August 21, 2018

Konfiguring KDE2 - page 4

Finding Help in the Right Places

  • June 2, 2000
  • By Dennis E. Powell

Twenty years ago, when I was a newspaper reporter, I worked with Adam J. Nagourney, now a reporter for The New York Times. I remember two things about him: he was (and is) a fine reporter, and he was the only touch typist in the office. Annoyed that other people were sitting at his desk when he wasn't there, which often resulted in his desktop (actual, not virtual) getting messed up, he rearranged the keycaps on his Selectric typewriter. Now no one used his desk, because no one could type there.

That worked fine for him, and it can work for you if no one else ever uses your machine or is served by it, if you never wish to discuss your system with anyone else, and if you never wish to get technical help from other users. KDE2, like almost all of Linux, is just a hair this side of infinitely configurable, and if you change everything that you can change, no one else in the world will be able to use your machine (nor will you, once accustomed to your configuration, be able to use any other machine). It is possible to go too far.

On the other hand, changing everything could be a security benefit--no one is going to screw up your machine if everything they encounter defies all common logic. (And in an era where employees are in great demand, establishing a company-wide system unlike anything one would encounter anywhere else would make your fine employees, trained by you, useless to another company.)

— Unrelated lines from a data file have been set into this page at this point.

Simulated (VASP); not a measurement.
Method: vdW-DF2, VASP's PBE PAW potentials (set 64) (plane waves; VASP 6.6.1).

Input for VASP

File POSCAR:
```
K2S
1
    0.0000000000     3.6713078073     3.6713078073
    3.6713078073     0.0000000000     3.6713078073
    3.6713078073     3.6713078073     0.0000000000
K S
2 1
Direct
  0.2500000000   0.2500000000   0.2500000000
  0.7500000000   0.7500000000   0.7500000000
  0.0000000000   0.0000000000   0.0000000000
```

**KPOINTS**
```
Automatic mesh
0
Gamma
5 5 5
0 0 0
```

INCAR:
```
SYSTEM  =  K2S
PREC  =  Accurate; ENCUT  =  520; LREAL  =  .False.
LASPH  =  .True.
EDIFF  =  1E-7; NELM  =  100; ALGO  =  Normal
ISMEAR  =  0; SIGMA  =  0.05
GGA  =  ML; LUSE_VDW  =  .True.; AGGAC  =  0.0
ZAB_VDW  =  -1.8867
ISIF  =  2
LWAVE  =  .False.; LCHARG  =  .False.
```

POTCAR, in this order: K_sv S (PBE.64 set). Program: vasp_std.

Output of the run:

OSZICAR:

But the chances are you'll be content to master the configuration options that you don't find on a menu, create your own, and produce a system that gives you that little edge in convenience and versatility that you seek.

Have at it! Oh, and one thing more. If you arrive at a configuration that you think would be of use to others, save it with a unique filename so that it doesn't overwrite another file if someone were to apply it, then send it to the maintainer of the application. In KDE apps, this can always be found in the Help > About menu item for the particular application. Offer it for inclusion in the KDE (or other) distribution. Sometimes it will be, and in any case interest is shown. Be sure to add a note of thanks to the author for making an application for you to play around with. And it might just be that with some pride you can point to your contribution to the effort.